Ken Chenault: That was the first mistake.
Andrew Baldwin: That was the first mistake — the only mistake that made sense. And they gave me a credit limit of $1500. And I told a friend the story. He said you’re an idiot for not being on American Express. So the next day I applied for American Express. The American Express gave me a credit limit of $25,000. And when I look back I can only think that you personally thought that I was 16 times more valuable than Visa did. So hopefully I can repay some of that appreciation through this time.
Ken Chenault: Thank you.
Andrew Baldwin: I want to start out the interview with a very similar question to what Roanak asked during his 2010 interview. You led Amex through a pretty incredible time right after you joined — right after you became CEO, 9/11 occurred. And then you also were the head of a financial services company during the worst financial downturn in 80 years and kept your job which is no small feat. Can you walk us through the one or two days that were the biggest tests for the largest challenges?
Ken Chenault: Certainly. First, just let me say it’s a real honor to be here. And obviously I remember Roanak very vividly and was just impressed with both his authenticity and his humility. So it means a lot for me to be here. Really appreciate it.

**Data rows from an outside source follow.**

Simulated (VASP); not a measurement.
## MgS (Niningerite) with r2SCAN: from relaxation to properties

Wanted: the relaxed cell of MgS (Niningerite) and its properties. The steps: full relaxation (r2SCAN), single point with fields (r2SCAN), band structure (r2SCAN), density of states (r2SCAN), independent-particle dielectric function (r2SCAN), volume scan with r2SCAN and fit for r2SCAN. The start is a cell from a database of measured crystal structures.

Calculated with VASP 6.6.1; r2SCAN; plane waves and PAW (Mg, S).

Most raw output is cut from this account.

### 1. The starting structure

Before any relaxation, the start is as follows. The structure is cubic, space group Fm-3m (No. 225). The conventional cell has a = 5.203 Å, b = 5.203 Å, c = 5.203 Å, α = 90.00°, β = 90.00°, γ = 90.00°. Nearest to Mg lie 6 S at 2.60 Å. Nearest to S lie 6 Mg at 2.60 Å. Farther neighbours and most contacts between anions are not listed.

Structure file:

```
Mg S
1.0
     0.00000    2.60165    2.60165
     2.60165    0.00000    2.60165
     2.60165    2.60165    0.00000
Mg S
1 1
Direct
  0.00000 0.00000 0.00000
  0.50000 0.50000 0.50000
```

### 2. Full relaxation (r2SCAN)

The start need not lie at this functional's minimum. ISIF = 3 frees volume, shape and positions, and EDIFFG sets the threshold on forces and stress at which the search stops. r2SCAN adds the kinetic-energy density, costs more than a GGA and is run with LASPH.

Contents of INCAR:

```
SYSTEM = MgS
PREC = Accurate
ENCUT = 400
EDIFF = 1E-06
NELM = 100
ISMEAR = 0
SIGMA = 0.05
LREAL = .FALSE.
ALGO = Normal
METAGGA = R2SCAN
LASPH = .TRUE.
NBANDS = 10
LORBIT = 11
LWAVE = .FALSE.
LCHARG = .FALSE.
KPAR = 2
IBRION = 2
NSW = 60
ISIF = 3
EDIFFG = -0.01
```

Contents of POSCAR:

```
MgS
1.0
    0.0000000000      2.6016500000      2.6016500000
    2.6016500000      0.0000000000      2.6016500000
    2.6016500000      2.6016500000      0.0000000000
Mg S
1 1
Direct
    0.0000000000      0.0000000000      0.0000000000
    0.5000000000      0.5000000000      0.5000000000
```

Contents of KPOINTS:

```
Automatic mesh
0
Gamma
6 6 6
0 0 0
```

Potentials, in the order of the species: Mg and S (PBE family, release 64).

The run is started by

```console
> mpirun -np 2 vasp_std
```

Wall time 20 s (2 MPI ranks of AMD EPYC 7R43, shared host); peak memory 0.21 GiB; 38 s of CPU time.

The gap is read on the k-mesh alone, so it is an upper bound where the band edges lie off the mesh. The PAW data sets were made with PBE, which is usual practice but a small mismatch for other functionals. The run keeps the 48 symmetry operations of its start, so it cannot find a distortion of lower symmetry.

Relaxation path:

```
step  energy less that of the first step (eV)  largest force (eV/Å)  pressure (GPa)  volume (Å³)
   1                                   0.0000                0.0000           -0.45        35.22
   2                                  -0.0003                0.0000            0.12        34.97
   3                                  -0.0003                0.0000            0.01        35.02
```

So let me just say that obviously 9/11 and the financial crisis were absolutely incredible. I would say the most horrible obviously was 9/11 from a emotional standpoint, because we lost 11 employees and the loss of human life is always a tragedy. What was most important there was to rally the organization, to understand both the reasons why they should be hopeful but also dealing with the reality that the travel industry was in total disarray. Spending on our credit cards had dropped dramatically. And what I recognized was that we had to transform the company in a relatively short period of time. And that leads me to one of, I think, the real challenges from a leadership standpoint, is how to be decisive and compassionate.
So within 60 days of 9/11 I decided that we had to substantially change our cost structure, which meant that we were going to have to lay off employees. And many people in my top executive team said this is not the time to do it. And from an emotional standpoint, they were absolutely right. The concern that I had was that the future of the company was at stake. And I said we have to do this in a compassionate way with our employees. But we have to do it.
And what I believe very strongly that one of things you’ve got to do in leadership is you need to tell people both the truth and you don’t talk down to people and you explain to people the reasons why. And I’ll cut to the chase just to simplify so we can also talk about the financial crisis, is what I explained to people were the reasons why what was happening to the company. And at that time we always do a employees survey. And a third of our incentive compensation is really based on the satisfaction and engagement of our employees because we really do believe in the service profit chain. And people said, Ken, if you’re going to lay off basically 12% of the workforce, the last thing you want to do is to do a survey on it. And I said not only are we going to survey the employees but we’re going to survey the people that we laid off. Because from a leadership standpoint everyone has to be held accountable.
And I think partially because of the times that we were in with 9/11 but also the leadership in the way that was done, we received the highest employees survey scores that we had in years. So that was very much a turning point for the company. And then frankly one of the most exciting things for me was over the last five to ten years is in fact to see some of those employees come back to the company because of the growth of the company and what was happening.
The financial crisis was very different. On one level, it didn’t have the emotion of the loss of human life. But you really felt that you were falling off the cliff. And in a crisis what I think is very very important and where it really hit me was when Congress voted against TARP. And I vividly remember my son is now a junior in college, calling me and saying, dad, everyone says that the company is going down and you’re going to be fired. And I said, Kevin, it’s not going to be that bad. Don’t worry about it. But the reality is that represented the fear. Because to me when messages permeate the playground, you know this is really serious that there are real problems. And for us where we were impacted is we were very reliant on the wholesale funding model. So we did not take deposits and so literally over a weekend and this goes to the power of a brand, I said we’ve got to get into the deposit business and both inside and outside the company, people said, given what’s going on with financial services companies in the environment, there was no way you’re going to get this up and running. The only way we could do it was in fact to work with third parties. So we, in fact, worked with other financial services companies to see to basically sell our deposit products.